I interviewed McCartney extensively in 1989 and he was still very bristly and not entirely nice about John and Yoko; he was clearly still sorting it all out. In 1996, McCartney got into a big flap about changing songwriting credits to McCartney-Lennon from their original billing. There was also an issue about Ono, as Lennon’s heir, getting money and rights back from Michael Jackson because of the songwriting law. It didn’t occur to McCartney that his rights were still tied up with Jackson because he, McCartney, was lucky enough to still be alive.

Now McCartney has given a startling interview to Esquire’s UK edition in which he reignites his old feuds with Yoko and calls out Lennon for having become a James Dean-like martyr. It’s very weird because over time he and Ono seemed to lay down arms and embrace as formerly estranged family members. Just last winter, Ono was invited to a dinner at Lincoln Center for Stella McCartney where she was treated like a favorite aunt by the whole extended Beatles family. Everything seemed hunky dory.

But McCartney says he really resented her after Lennon died because she kept saying that “John was everything” in the Beatles. He says: “But then strange things would happen. Like Yoko would appear in the press, and I’d read it, and it said [comedy Yoko accent], “Paul did nothing! All he did was book the studio…” Like, “F–k you, darling! Hang on! All I did was book the fucking studio?” Well, OK, now people know that’s not true. But that was just part of it. There was a lot of revisionism: John did this, John did that. I mean, if you just pull out all his great stuff and then stack it up against my not-so-great stuff, it’s an easy case to make.”

So that’s saying let’s take “Imagine” and “Watching the Wheels” and compare them to a bad Wings song, like “Let ‘Em In.” That’s an easy case. But in this writer’s opinion, sorry, McCartney’s best outweighs Lennon’s best, with maybe the exception of “Imagine.” And that’s a debate that goes on forever without resolution.

 The other big quote from the interview which will live on: “When John got shot, aside from the pure horror of it, the lingering thing was, OK, well now John’s a martyr. A JFK. So what happened was, I started to get frustrated because people started to say, “Well, he was The Beatles.” And me, George and Ringo would go, “Er, hang on. It’s only a year ago we were all equal-ish.” Yeah, John was the witty one, sure. John did a lot of great work, yeah. And post-Beatles he did more great work, but he also did a lot of not-great work. Now the fact that he’s now martyred has elevated him to a James Dean, and beyond. So whilst I didn’t mind that – I agreed with it – I understood that now there was going to be revisionism.”

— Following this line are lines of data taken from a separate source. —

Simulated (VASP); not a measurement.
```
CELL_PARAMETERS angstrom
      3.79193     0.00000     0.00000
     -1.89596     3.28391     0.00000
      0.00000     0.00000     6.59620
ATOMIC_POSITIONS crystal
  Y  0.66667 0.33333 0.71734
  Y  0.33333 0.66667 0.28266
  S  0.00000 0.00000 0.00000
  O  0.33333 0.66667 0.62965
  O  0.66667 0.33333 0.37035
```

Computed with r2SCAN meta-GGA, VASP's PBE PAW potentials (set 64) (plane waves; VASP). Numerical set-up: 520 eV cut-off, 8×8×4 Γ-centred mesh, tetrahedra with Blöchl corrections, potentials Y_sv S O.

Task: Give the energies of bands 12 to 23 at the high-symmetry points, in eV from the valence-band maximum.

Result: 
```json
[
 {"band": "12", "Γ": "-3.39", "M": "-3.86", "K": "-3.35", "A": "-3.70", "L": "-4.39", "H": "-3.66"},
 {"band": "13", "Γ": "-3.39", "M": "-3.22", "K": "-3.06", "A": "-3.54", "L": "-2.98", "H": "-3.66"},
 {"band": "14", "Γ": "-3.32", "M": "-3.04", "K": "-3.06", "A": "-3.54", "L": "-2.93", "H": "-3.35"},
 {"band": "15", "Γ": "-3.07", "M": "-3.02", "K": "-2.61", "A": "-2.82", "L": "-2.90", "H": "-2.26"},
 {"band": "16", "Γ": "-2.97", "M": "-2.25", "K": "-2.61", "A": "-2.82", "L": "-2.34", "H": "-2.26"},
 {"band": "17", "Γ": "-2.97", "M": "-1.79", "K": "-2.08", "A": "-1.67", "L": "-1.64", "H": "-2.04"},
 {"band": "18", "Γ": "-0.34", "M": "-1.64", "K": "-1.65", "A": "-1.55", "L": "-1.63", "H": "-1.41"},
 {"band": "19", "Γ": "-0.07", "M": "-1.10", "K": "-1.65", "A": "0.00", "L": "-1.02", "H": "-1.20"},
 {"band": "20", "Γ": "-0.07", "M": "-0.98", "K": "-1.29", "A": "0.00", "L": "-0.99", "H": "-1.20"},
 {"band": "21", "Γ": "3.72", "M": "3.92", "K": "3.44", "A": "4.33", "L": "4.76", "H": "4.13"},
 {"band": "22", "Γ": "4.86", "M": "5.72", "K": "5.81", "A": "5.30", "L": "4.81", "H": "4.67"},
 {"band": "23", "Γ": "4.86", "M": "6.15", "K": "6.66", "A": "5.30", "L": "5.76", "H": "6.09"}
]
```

Anyway, great work by Alex Bilmes. Paul McCartney is indeed our greatest living rock star. His story is THE story of post-Tin Pan Alley music. His influence, like George Gershwin’s, will go on forever. But we love the gossip, and we love him regardless. He’s 73, and playing shows this week somewhere, and  all summer, as if he were 33. Why? He tells Bilmes: “Because it’s my job.” We’re amazed. No maybe about it.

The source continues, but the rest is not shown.